All articles in Volume 13 Issue 16

Priorities for change


In the last issue of The Boardroom Report we asked members to give us their views on the issues that should drive a national reform agenda. Our poll of members revealed a number of views that will help us form the positions that we will take to a national reform summit that we are attending on August 26.The summit has been jointly convened by The Australian Financial Review and The Australian newspapers.

The Australian Institute of Company Directors will be among 80 organisations in attendance: others include the Australian Council of Trade Unions, the Australian Council of Social Service, the Business Council of Australia and the Australian Youth Affairs Council.

Our poll found that AICD members believe that partisan politics, short-termism and lack of political leadership are the biggest impediments to better public policy outcomes in Australia.

Our bi-annual Director Sentiment Index had previously told us the directors believe infrastructure investment is too low and we now know from our latest poll that telecommunications, urban transport and regional roads and rail are the areas that directors believe require the most funding. Indeed, the poll tells us that directors are adamant that an agreed pipeline of infrastructure projects is a priority for the nation.

The poll results again indicate a strong desire for tax reform – it was ranked as the number one priority for boosting productivity growth. Simplification of the tax system and social equity were identified as the two primary factors that should drive broad reform of the tax system.

We will keep members informed of the outcomes of the national reform summit, and any subsequent developments in this space to which the AICD contributes.

The shrinking life expectancy of companies

A Boston Consulting Group (BCG) study of 35,000 listed companies in the US has shown the average life span of companies has "significantly decreased" from just over 55 years to less than 35 years.

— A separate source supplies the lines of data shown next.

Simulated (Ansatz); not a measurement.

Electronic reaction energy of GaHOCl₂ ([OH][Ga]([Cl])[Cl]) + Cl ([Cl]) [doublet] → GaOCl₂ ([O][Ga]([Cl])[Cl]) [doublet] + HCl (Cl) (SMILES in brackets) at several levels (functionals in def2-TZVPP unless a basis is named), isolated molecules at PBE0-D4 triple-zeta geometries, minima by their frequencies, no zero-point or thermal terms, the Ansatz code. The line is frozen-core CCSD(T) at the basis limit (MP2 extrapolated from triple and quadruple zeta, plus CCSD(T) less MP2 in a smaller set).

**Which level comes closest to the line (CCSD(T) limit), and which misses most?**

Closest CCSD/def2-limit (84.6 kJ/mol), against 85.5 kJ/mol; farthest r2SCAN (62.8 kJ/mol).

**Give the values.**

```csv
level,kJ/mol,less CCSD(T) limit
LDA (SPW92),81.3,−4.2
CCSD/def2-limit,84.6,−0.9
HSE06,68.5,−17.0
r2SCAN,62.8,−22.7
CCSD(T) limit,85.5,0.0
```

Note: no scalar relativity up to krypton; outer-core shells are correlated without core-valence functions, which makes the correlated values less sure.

The study looked at companies failing as a result of insolvency, liquidation, merger or acquisition and other causes, which BCG states are unintended and associated with management failure. It found that almost one tenth of listed companies in the US fail each year. This is an astonishing five-year exit risk of 32 per cent compared to 5 per cent in 1965.

While the Australian experience may or may not be similar, the US experience may provide some guidance for both listed and unlisted companies. The US study found the "mortality risk" occurred relatively equally across industries and across sizes and ages of businesses. That means all companies have similar risk.

The BCG study compares the pattern of failures to the cycle experienced by forest and eco systems. This cycle, known as the Holling Cycle was also used by Dr Robert Kay in his recent study about good governance.

BCG also contends that the dramatic fall in the life of companies is due to the booms of the 80s and 90s in which a large number of companies were listed – some failed and some survived. The survivors then disrupted the established businesses, whose survivors then acquired smaller players.

The study found that rapid falls in revenue resulted in more exits, but that this was closely followed by rapid growth. Not surprising though was that lower overall EBIT was generated by younger companies that exited.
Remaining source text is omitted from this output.